When you create a page, you start with some text and what you’re doing as a developer is adding markup to that content that helps define the structure of the page. You can think of it as creating an outline of a book. The book might have a title and some headlines or other content.

You can take a peek at this outline using different browsers. In Google Chrome, you can right click on a page and then choose inspect. You’ll be taken to a special developer view where you can see the outline that HTML is describing.

On the left side of the elements tab, you’ll see a series of triangles that you can use to expand and collapse the outline. There’s also an outline navigation bar at the very bottom of the page.

Notice that when you hover over the content on the page or you make selections on the elements tab, the browsers will highlight that area of the page.

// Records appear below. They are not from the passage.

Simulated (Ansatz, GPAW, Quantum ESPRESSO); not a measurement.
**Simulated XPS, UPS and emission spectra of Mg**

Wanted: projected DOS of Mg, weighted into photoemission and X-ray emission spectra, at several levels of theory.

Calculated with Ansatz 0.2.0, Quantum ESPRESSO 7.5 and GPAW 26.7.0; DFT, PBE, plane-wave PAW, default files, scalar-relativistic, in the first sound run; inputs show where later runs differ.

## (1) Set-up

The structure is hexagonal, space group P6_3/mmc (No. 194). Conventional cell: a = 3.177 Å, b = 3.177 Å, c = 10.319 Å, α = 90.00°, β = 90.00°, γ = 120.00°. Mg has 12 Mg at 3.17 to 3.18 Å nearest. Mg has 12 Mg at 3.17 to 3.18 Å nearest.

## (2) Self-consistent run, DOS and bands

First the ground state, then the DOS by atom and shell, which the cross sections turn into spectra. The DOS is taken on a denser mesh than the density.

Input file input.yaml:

Your editor can also do that, but only if you’re using whitespace to intent code properly.


Structural Elements

  • Block level
  • Define areas
  • Common and generic

Author Notes

Structural elements in HTMl are a set of block level elements that help you futher enhance the structure of your sites. By block level, we mean that these are major sections of your site which are usually displayed as having space before and after the section.

They are useful because them make it easy to define areas of content and separate the regular content from utility areas on your HTML. So for example, you can identify a section of code to represent a footer. That usually means the bottom of a page or even another section with some supporting content.

They are usually fairly common areas that people have on websites like headers, footers, navigation, sidebars, etc. Although these names have specific conotations in terms of usage, they are flexible enough so that they can take on a few different contexts. For example, you can have the footer tag come to define the bottom footer of the whole page, but it could also mean a footer at the bottom of some html displaying a product.


  • Introductory content
  • Inside other elements

Author Notes

The header element represents introductory content and it’s often used at the top of a page. At the top of the page it often contains the navigation for the site or some introductory content.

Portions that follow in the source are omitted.